Music and the Computer: Up-Ending the Family Tree

Keynote Address to the 1995 Conference of the Australian Computer Music Association

Introduction

Computer music is nearly forty years old. Electronic music is twice that old, dating back to the invention of the Theremin Vox. In that time, computer music has brought together many diverse disciplines, creating hybrids such as psycho-acoustics and algorithmic composition, as well as spawning its own diverse branches. These range from performance instruments to music printing, from MIDI sequencing to automatic transcription. Such diversification is an indication of the success of the field. Yet some categorical divisions arose as a result of philosophical schism, often in response to limitations in the technology of the day.

As this is my first trip to Australia, it seems fitting to flip things upside down and take a fresh look at some of these traditional divisions. Focusing on areas such as sound synthesis, performance, and the role of the composer, we will see which of the familiar constructs still apply and which may no longer serve our best interests. The intention here is not to survey all existing work--this would require more time than we have--but rather to discuss a few examples drawn from my own work and that of several of my colleagues in order to show that hybridization is still an active force throughout the computer music family tree.

Synthesis vs. Sampling

One of the earliest dichotomies in electronic music was between recording-based music (i.e. Musique Concrete) and pure synthesis. In today's terms, this expresses itself as sampling versus synthesis. The strength of the recording-based approach is that the source material is itself of great richness. However, this complexity is achieved at the expense of flexibility. While the recording accurately depicts a snap-shot of an instrument, as soon as it is placed in a musical context requiring variety of expression, it falls flat, no more than a cardboard cut-out with nothing behind it. In contrast, synthesis allows for great malleability but is hard-pressed to create realistic sounds.

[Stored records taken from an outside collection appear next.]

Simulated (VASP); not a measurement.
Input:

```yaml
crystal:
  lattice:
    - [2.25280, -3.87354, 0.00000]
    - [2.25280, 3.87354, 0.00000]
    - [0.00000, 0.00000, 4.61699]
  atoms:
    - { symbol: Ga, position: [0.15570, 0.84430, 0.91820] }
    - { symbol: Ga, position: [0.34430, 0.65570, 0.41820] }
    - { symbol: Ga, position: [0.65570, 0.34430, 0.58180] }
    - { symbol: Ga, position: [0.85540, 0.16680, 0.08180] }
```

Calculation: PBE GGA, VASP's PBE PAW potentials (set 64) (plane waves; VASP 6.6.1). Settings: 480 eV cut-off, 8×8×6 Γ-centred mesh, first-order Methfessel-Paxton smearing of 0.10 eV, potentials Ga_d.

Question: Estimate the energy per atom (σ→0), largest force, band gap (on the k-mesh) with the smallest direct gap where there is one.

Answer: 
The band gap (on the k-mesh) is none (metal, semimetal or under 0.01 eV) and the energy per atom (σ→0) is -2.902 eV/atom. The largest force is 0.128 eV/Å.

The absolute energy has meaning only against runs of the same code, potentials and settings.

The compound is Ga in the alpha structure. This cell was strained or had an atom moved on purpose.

If we examine the current crop of samplers and synthesizers, we find manufacturers sensing the limitations of the extreme positions and moving toward the center, creating hybrid instruments. So-called "samplers" are enhanced by synthesis-like techniques such as pitch-shifting, looping, dynamic filtering, amplitude enveloping and other modifications that move far away from the pure recording-based paradigm. In fact, a looped sample is nothing more than a synthesizer's wave table oscillator with a wave table much longer than the period of the fundamental frequency. Meanwhile, so-called "synthesizers" now incorporate sampled wave tables, which may then be used as (for example) FM modulation signals. The distinction between sampling and synthesis is then reduced to a matter of degreeÑhow long is the wave table and what other techniques are applied?

A closely-related issue is that of analysis-based synthesis methods versus those not based on analysis data. Analysis-based synthesis methods, including the phase vocoder and linear prediction, are similar to recording-based methods except that the recording is analyzed to convert it into a more pliable and meaningful parametric representation. These techniques offer great realism but require massive amounts of data that is difficult to manage and store. Also, in that in order to synthesize a particular musical phrase, it is necessary to obtain a recording of that phrase. When the time comes to synthesize another phrase, a new recording must be obtained. In contrast, the non-analysis-based methods, such as FM, are much more flexible but do not provide the same level of realism.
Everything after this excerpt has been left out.